As you’ve probably heard, the Texas school board recently gave preliminary approval to a new social studies curriculum — changes that will potentially impact social studies and history curricula nationwide because Texas is one of the largest textbook markets in the nation.
Since January, Republicans on the board have passed more than 100 amendments to the 120-page curriculum standards affecting history, sociology and economics courses from elementary to high school. The standards were proposed by a panel of teachers.
“We are adding balance,” said Dr. Don McLeroy, the leader of the conservative faction on the board, after the vote. “History has already been skewed. Academia is skewed too far to the left.”
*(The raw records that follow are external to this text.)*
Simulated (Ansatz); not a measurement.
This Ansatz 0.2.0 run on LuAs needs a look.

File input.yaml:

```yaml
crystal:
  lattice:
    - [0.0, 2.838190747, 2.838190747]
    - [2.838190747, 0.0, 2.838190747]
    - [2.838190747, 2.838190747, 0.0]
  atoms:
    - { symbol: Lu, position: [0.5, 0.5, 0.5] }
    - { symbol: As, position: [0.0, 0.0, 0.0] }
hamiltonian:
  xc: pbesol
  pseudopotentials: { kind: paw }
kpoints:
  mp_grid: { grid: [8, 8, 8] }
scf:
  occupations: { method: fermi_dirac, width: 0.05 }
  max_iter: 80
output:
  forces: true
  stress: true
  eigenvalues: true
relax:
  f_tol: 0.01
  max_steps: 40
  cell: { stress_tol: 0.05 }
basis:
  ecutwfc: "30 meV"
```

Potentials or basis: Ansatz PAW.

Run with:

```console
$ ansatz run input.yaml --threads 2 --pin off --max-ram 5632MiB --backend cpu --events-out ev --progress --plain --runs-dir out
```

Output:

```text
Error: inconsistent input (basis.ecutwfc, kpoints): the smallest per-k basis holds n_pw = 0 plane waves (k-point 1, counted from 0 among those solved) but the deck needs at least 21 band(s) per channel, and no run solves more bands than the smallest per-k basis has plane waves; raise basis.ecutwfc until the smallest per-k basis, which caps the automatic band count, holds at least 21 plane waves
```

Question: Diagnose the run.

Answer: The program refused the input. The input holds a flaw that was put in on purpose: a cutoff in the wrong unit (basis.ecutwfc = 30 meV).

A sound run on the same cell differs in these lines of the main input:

In short, the changes were made because the conservative majority on the board believes the curriculum proposed by high school and social studies teachers reflects their left-wing bias. And the list of proposed changes is indeed radical — see here and here.
Here’s my take:
I have no trouble whatsoever believing that the current curriculum has a left-wing bias. History professors are most certainly biased — they vote at least 7-to-1 Democrat, just one statistic in a mountain of evidence — and high school social studies teachers learned how to teach by taking lots of classes from history professors.
That said, McLeroy and his friends clearly have little interest in teaching an “unbiased” version of history. There’s a big difference between tempering the unwavering enthusiasm for LBJ’s Great Society, or ensuring the gold standard is explained properly, and specifically mandating a Judeo-Christian chronicling of the nation’s founding. There’s a big difference between reducing errors of omission and rewriting history to favor your own ideological persuasions.
Okay, so at least we can all agree on the problem — that both the teachers and the school board are biased — right? Not exactly. The Times, for one, reliably sticks its head in the sand on this point:
It was a disturbing intervention by the board’s Republican majority into educational decisions best left to the teachers and scholars who have toiled for almost a year to produce the new curriculum standards…. [Students] deserve to have a curriculum chosen for its educational value, not politics or ideology.
I do sympathize with the teachers, but my sympathy is more in line with Art Carden’s insights:
I would suppose that being a public school teacher in the face of such controversies is demoralizing because control of your classroom is in the hands of some far-off board or bureaucrat indulging the pretense of knowledge. Theirs is a fatal conceit for everyone involved: teachers’ hands are tied, students’ options are limited, and everybody loses. I know I would be demoralized if my syllabi were handed down from a College Board in Nashville or Washington, and I’m pretty sure our students would be demoralized if they couldn’t take their business elsewhere.
Maybe there simply isn’t any solution to the problem of bias in educating future generations of leaders, but Art alludes to a more practical solution: getting out of the business of mandated statewide curricula. As Russ Roberts explains:
Of course it’s going to a political decision instead of the one that’s best for the students. But maybe just as importantly, it imposes a one-size-fits-all solution. So while I happen to like more Hayek, I’m sure there are many things I wouldn’t like about the Texas state schoool decision. But all parents are stuck with the state-wide decisions…. [I]nstead of competition among schools over what children should learn, it’s a top-down decision. Bad idea.
Although some people will be more than a little upset at the thought that someone, somewhere, might be learning social studies in a manner they feel to be harmful, it sure beats having a small and politicized group of people decide for students all across Texas (and the nation?) decide what’s in the best interests of all concerned.